Someone in supply read my blog entry about not having the proper equipment, I think (I’m actually just kidding). Yesterday with no effort on my part, I got a flak vest that fits properly. Then, an hour or so later I was told to go over to supply because they had a helmet for me. I didn’t hold my breath but I went over to supply. Sure enough, they issued me a brand new, extra large, melon bucket. It fits wonderfully. I could wear it for days without pain.
How I ended up with a flak jacket the fits is an good story too. I don’t know how but the unit got some Kevlar Interceptor vests with plates. These are the body armor that will actually protect the wearer from direct fire. These vests were issued out to the guys who stand watch on the gun mounts. These are the guys most likely to get shot at. The vest I got, a Vietnam era style flak vest, had been issued to a guy who got an Interceptor. When he got the Interceptor, I got his flak vest.

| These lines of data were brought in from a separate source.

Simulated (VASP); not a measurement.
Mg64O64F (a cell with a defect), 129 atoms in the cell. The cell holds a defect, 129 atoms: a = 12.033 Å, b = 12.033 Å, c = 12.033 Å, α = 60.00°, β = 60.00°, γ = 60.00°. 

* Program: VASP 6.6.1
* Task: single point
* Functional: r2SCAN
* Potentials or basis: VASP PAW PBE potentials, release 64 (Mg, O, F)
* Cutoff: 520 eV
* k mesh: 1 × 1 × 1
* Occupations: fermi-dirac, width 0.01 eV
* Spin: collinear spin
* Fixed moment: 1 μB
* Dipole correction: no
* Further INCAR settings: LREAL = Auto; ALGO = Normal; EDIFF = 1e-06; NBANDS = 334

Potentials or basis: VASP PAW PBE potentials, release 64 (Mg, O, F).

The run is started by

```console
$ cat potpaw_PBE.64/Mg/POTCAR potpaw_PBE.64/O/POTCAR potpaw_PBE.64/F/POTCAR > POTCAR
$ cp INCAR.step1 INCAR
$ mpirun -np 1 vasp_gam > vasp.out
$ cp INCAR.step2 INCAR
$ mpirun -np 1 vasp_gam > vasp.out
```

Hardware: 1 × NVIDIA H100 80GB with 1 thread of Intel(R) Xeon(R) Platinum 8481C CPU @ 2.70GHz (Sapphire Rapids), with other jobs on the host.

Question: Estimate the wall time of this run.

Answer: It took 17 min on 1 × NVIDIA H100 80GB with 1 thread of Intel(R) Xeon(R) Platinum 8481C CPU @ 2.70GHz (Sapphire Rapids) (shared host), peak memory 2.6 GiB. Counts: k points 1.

But why does our unit leadership have to make choices about who gets the better protection and who gets none? Why has replacing Vietnam style flak vests with body armor that will actually protect us from enemy fire been designated “non-priority” as this article states (this article provides more background on the vest and its predecesor)? Is it that Naval Coastal Warfare is a rear guard command and therefore does not warrant or need this protection? If this is true then doesn’t it follow that we also do not need the various heavy weapons that we are manning either? The very positions we man – operational positions as well as the gun mounts – make each one of us a high value target to the enemy. NCW personnel are the gatekeepers for those who seek to repeat the mission that killed 17 members of the USS Cole and injured 39.
But the article points out that forward units who are involved in direct interaction with the enemy are also not being provided with the protection that would allow them to survive contact with the enemy. Why? How much do Kevlar Interceptor vests and the plates that go in them cost? More than the life of an soldier, sailor or marine? Think I’m being over dramatic? Ask one of the guys from the 4th ID or one of the other units that’s been in Iraq for the past year. Most of those guys have buried at least one person that they knew personally. Many of them have buried three or four. All of them have turned out for more memorial services than most people go to in their entire life. I kind of wonder how much one of those guys thinks a Kevlar Interceptor vest and its plates are worth?